If there is a book on M&As in the media industry, at least one chapter needs to be allotted to the Sinclair-Tribune merger.
Recognized as one of the most diversified local TV station operators, Sinclair had showed its interest in acquiring Tribune Media that owns close to 42 TV stations. The mega deal worth $3.9 billion was announced last year in May, but the trek ahead wasn’t easy as expected.
Currently, the merger is awaiting a clearance from the Federal Communications Commission (FCC) and the Department of Justice. If this deal gets a nod from the regulators, Sinclair, which owns over 173 broadcast stations, will dominate in 70% of the American households beating other (major) players like 21ST Century Fox and Texas-based Nexstar.
If this deal gets a nod from the regulators, Sinclair, which owns over 173 broadcast stations, will dominate in 70% of the American households
The review of this merger has been so far delayed by the FCC. And it has now demanded that Sinclair sell a handful of its assets so that it meets the ownership guidelines. Even before the deal, Sinclair owned 6% more TV stations than what was stipulated by the authorities. Succumbing to this pressure, Sinclair has agreed to sell its TV stations in New York and Chicago. The company has also decided to divest some of its businesses in smaller markets including Seattle and St. Louis. Surprisingly, Sinclair made these announcements without having a suitable buyer for WPIX in New York and WGN in Chicago.

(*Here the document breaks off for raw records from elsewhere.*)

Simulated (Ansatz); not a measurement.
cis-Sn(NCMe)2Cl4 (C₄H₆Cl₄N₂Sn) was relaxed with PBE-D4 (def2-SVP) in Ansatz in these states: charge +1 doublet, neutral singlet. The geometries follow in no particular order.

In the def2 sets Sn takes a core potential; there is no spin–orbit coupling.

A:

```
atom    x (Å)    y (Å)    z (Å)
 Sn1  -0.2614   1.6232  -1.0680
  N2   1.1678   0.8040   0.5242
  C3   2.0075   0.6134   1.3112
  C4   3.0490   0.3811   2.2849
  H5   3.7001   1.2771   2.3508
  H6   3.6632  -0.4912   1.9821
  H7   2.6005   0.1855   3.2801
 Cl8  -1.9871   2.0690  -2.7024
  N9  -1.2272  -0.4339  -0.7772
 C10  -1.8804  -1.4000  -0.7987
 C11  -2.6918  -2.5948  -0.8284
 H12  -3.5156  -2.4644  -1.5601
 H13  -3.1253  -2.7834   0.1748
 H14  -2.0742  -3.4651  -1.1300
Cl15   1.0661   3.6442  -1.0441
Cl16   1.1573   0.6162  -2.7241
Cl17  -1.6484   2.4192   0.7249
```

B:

Apparently, Rupert Mudroch 21st Century Fox has been eyeing the TV stations that are currently owned by Tribune Media. And, it is heard that Fox is in talks with Sinclair. This decision makes sense as Mudroch’s company is in talks with Walt Disney as it plans to unload parts of its media company. The Murdochs are more likely to shift their focus on the broadcast network. This gives Sinclair a larger control on the broadcast distribution over 21st Century Fox. Hence it wouldn’t be surprising to see Fox scooping those TV stations that Sinclair unloads, but it is less likely to take those stations functioning in smaller markets.